Death to death sentence

Death to death sentence

Death to Death Sentence, Hindi Movie “Dushman’’, Telugu Movie Khaidi Babai. Years ago, there was a Hindi movie “Dushman’’ wherein the hero, a lorry driver, kills a person accidentally. It is culpable homicide. The deceased was the breadwinner of a poor family.

Years ago, there was a Hindi movie “Dushman’’ wherein the hero, a lorry driver, kills a person accidentally. It is culpable homicide. The deceased was the breadwinner of a poor family. The judge, a practical man, realist who could weigh the pros and cons of his judgment, entails the criminal to take reins of the family. But how will the family take the killer as part of their family? The destroyer becomes the protagonist. It was an interesting melodrama with extremely dramatic, humanistic undertones and it made box office gel. It was subsequently made into a Telugu movie (Khaidi Babai) which was equally successful. There was a sequel to this. I worked at Sambalpur, All India Radio. R.S.Mahapatra, a first class judicial magistrate and a good friend of mine, came to me one day and said: “I had another hero in my court the other day, who took the lead from this offender in ‘Dushman’ (the popular matinee Idol Rajesh Khanna was in the main lead) and killed not one but three. I sentenced him to life.’’ Reformation for one ended as a bad example to the other.

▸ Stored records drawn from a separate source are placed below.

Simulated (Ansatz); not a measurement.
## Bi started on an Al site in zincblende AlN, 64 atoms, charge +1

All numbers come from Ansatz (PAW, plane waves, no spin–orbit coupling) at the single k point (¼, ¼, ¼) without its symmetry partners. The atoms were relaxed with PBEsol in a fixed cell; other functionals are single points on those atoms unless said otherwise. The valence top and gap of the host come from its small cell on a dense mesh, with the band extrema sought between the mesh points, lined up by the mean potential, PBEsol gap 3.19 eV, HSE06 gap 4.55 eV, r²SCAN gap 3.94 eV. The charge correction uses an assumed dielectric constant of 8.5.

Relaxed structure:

Capital punishment has been a topic of debate in this country for long. The death sentence, though legal from the Indian penal system in a prescriptive sense, runs counter to the core objectives of the justice system and underlines the incoherence of Indian penology, according to some legal luminaries as also Human Rights activists.
In a recent judgment, a Supreme Court bench, modifying the Madhya Pradesh High Court’s verdict against Dwarikendra from death to life sentence, said: “Brutality of murder need not warrant for the age-old concept of an eye for an eye, but the courts should be more sensible in applying the finest strands of jurisprudence in not getting carried away by the emotional retributional attitude”. They asserted that “we cannot lose sight of the fact that brutality cannot be the only criterion to categorise the crime as the rarest of rare one’’.
Macaulay, who drafted the code more than a century back, was very cautious when he said that capital punishment ought to be sparingly inflicted. He provided a rationale for making this punishment applicable to the rarest of rare instances. And here is the slippery ground. How sparingly? Is it the individual discretion of the judge in a given case or from the point of view of society at large affected by the crime or enraged by it? Can a judge enlarge his vision in weighing the damage consequent to the crime and also accommodate the public perception into consideration? The history of jurisprudence has become much more subtle and ‘sparingly’ complicated.
A man’s mind is often fallible when it concerns the psyche of the community. Also, individual sensibility sinks and submerges the collective jingoism. This is more true when one judges a crime which results in a mass upsurge. But how does the collective psyche of a society come into consideration in a crime committed by one or a few individuals? Today’s media explosion brings any happening to the doorstep of the individual and his reaction ventilates the collective upsurge.
Take the recent Nirbhaya case. The public anger and outrage across the country was unprecedented and electrifying. Lakhs of people pre-judged the crime through media even before the verdict could be arrived at in the courtroom. The eventual judgment was nothing but a ratification of the popular view. Very often mass upheaval undercuts selective sensibility.
The wisdom and discretion of the court is prone to get muddled in the din created outside its four walls and the popular perception very often cuts through the individual and independent sensitivity of the judge, however objective he may be. The avalanche of a generalized emotion outweighs the nuance of the judicial sensitivity. This is a corruption, unavoidable in today’s media ‘shock’, to borrow an expression from Alvin Toffler. This is an inevitable compulsion and limitation. Is the court trying to be wary of the people outside, conscious of their reaction? Or get carried away by the upsurge? Was Macaulay keeping these restraints in his mind when he wanted employment of the utmost discretion? Did the bench in the recent judgment recycle the very apprehension?
Here is how a housewife from South reacted to the verdict on Nirbhaya case sentencing all the miscreants to death. “Ordinary people like us are not Mahatmas or saints….. all fathers and mothers and sisters of women(sic) are satisfied that justice has been done’’. Is this too simplistic a view that jurisprudence can be brought into?
This is how a Madras High court advocate reacted: “The death penalty is not only barbaric and immoral, but also contradicts the criminal justice system’s core objective of rehabilitating and reforming the offender. The guillotine shuts the opportunity once and for all. This penological schism is compounded more and more in today’s world where the crime has become a day-to-day occurrence and the criminal is getting more emboldened because of the lack of teeth or the will of the system in bringing him to book.”
It was Justice V.R.Krishna Iyer, a former judge of the Supreme Court, opposed to capital punishment who said: “Half the world has abolished it. Gandhi was against it. God has given life and He alone can take it away. …” A death sentence on the death sentence is the finest tribute to the culture of the Buddha and Gandhi.